This is a random journal/scimag, basically went to {{libgen_root}}/scimag/journals/ and 32406 <=> [A][0] from browsing into the scimag/journals/ tree.

Journal page [template] The journal page gives:

Journal: | {{Journal_Title}}

Publisher: | {{Publisher}}
ISSN (print): | {{ISSN}}
Website: | http://{{journal_site}}
Description:
{{description}}

All articles: | search | DOI list

YYYY | Volume 1 ... n

If you could provide methods such that libgen.journal (or scimag).download_year(), or .search_issn(), .search_title() to return a hash/array of a hash/array, eg [2009,2008,...] => [1,2,3,4] of this journal page's journals/scimags. Further, you should be able to download() by year(s), issue(s), DOI(s)[!!!]. DOIs are particularly important for reference here, and it would be great to be able to search by DOI (the DOI per each journal is always always the journal/scimag root followed by /doi; probably (untested) https?://{{libgen_root}}/scimag/\d{5}/doi

So, perhaps a few different download and search methods warranted.

P.S. I am no Python wizard!

Type-IIx commented 3 years ago

I see that the API (JSON) does not support scimag yet! I went to the source (https://forum(dot)mhut(dot)org/viewtopic.php?f=17&t=6874) to ask about this.

I would suggest, you have the freedom to build methods that do not rely on their API; or you could contribute to their API.

A (clunky) method that apparently works: Right now you can take SQL database dump in "Download" section of main sites http://{{libgen_root}}/scimag/ and search articles (e.g., by DOI) in it.
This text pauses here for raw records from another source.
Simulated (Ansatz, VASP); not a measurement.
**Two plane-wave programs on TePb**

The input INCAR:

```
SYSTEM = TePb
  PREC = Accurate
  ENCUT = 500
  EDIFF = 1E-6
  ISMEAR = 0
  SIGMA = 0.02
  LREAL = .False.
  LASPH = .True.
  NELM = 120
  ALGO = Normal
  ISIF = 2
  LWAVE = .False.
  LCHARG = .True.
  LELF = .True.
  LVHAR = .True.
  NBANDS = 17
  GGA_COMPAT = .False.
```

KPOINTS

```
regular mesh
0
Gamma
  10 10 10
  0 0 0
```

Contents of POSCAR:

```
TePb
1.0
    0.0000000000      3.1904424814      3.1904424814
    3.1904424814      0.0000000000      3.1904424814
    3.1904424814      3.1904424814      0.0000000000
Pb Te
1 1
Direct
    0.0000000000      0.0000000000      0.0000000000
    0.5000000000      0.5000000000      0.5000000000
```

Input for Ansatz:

BeastImran commented 3 years ago

I have already implemented journal, mags are on the way. The problem is i have very constrained time to spend on this project, But i am spending some.

Their API is not very cool so i had to scrape the results for better data.

Any way, i hope you will love the next release, i will probably publish it in 10 to 15 days or so 😅 It will take time.

Thank you for showing interest 👍🏻